Sander Goldberg
It is a fact universally acknowledged that the edition of a fragmentary work can be no
more reliable than those of the sources upon which it draws. Less widely recognized, but
no less true, is an important corollary: arguments based on the testimony of a fragmentary
work will be no more reliable than the edition on which they are based. So, to take a
simple example, a character in Ennius’ Annales certainly referred to the city’s founding
as some 700 years before his own time (154-5 Sk.), but to say the speaker is Camillus and
that the calculation works back from the Gallic sack of 387/6 BCE is a statement based
less on Ennius than on Otto Skutsch’s presumptions in editing Ennius, such as resting the
order of fragments and reconstruction of contexts on little more than a perceived parallel
in Vergil, an echo in Livy, or the conviction that a poem called Annales must have
accounted for all major events of Roman history in chronological sequence. Question
those presumptions, as we now increasingly do, and the whole scholarly edifice begins to
totter. Yet how could the user of such an edition not respect the expert opinion of its
editor? Is not the very point of an edition, especially an edition with commentary, to do
work that the end user will not then have to re-do? Readers expect to be empowered by
the knowledge they find between such covers. The problem is two-fold. First, editions
also empower their editors. By setting the terms for future engagement, they can make it
difficult for readers to think beyond what editors tell them. Second is the awkward fact
that the more thoroughly honest an edition is, the more willing it is to present
complexities of transmission and interpretation, the less user-friendly it becomes. The
simpler the reader’s task, the more dependent that reader is on the editor.

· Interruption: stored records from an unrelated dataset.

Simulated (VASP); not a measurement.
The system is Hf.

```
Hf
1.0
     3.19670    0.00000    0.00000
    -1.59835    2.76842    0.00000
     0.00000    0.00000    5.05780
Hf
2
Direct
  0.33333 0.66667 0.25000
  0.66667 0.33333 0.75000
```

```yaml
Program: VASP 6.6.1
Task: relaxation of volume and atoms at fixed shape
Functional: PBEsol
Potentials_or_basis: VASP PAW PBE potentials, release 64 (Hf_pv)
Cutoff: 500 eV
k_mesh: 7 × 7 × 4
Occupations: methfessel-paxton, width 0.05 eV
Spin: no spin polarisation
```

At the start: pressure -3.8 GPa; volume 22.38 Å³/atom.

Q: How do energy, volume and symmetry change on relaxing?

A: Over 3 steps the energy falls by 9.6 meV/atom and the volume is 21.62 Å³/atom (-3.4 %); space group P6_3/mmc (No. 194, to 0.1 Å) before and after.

Such problems loom ever larger as scholars turn increasingly to fragmentary material
with an ever-expanding range of questions: not just to recapture some sense of lost
authors and genres or to gain greater control over extant ones through comparison with
lost predecessors and contemporaries, but to explore the very function of texts in ancient
cultures, whether to ask how and why Cicero quoted literary texts as he did or what
ancient traditions meant to later authors like Athenaeus or Gellius or Macrobius. Etc.
Questions like these get well beyond the philology of fragments but are, ultimately, no
less dependent on editorial practice than more specifically text-centered lines of inquiry.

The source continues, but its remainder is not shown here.